I'm a reservoir engineer, not a sysadmin. But over the course of a couple of days I designed and built a GPU compute cluster for Ridgeline Engineering from the ground up. Here's what that process actually looked like — and why it was worth it.

The Goal

The objective was straightforward: free up my workstation and give other engineers and geoscientists at Ridgeline access to real compute power for reservoir simulation workloads. When you're running GPU-accelerated simulators, tying up a workstation for hours isn't sustainable — especially when multiple team members need access.

The Hardware

The cluster runs NVIDIA RTX 6000 Ada and RTX 6000 Blackwell professional GPUs, managed by a virtualized head node handling job dispatch and shared storage via NFS over a dedicated 10GbE backbone. We chose professional workstation cards over consumer alternatives deliberately — fewer, larger-memory GPUs means fewer domains and less communication overhead when running MPI-distributed simulations.

The Software Stack

Intel MPI handles domain decomposition across GPUs and nodes. SLURM manages all job scheduling — priority queuing, GPU-aware resource allocation, and automatic dispatch to available compute nodes. The system is designed to scale: adding a new node is as simple as mounting the NFS share, copying the SLURM and Munge configs, and registering it.

What I Actually Learned

It was a couple of days of concentrated trial and error. Configuring NFS exports, debugging MPI communication between nodes, getting SLURM's GPU resource detection working with heterogeneous cards, setting up Munge authentication. None of it was plug and play. Every layer had its own learning curve and most of those hours were spent reading documentation and troubleshooting failed service starts.
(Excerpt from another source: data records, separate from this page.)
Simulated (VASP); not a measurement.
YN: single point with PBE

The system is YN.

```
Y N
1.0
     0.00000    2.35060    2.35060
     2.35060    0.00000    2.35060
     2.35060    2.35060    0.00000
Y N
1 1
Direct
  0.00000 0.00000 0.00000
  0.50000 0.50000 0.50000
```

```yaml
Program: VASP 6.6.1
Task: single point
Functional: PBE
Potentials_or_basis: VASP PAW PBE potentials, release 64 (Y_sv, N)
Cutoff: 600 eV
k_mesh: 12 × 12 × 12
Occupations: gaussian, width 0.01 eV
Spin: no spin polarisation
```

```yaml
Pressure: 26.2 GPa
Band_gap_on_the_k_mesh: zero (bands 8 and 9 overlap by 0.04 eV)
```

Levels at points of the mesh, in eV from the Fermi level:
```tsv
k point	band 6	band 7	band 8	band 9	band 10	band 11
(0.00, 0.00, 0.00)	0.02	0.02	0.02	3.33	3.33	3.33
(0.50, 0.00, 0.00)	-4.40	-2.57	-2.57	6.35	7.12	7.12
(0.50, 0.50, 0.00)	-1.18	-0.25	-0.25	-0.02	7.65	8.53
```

But that's exactly the point. Understanding your compute infrastructure at this level changes how you think about simulation workflows. You know what's actually happening when a job runs, where the bottlenecks are, and how to optimize for your specific workloads.

The Takeaway

If you're an engineer thinking about building compute infrastructure instead of renting cloud time, do it. The learning curve is steep but the payoff is real. Faster turnaround on complex reservoir studies — whether that's CCUS feasibility modeling or field development planning — makes a measurable difference in what you can deliver to clients. And you come out the other side understanding your tools at a much deeper level.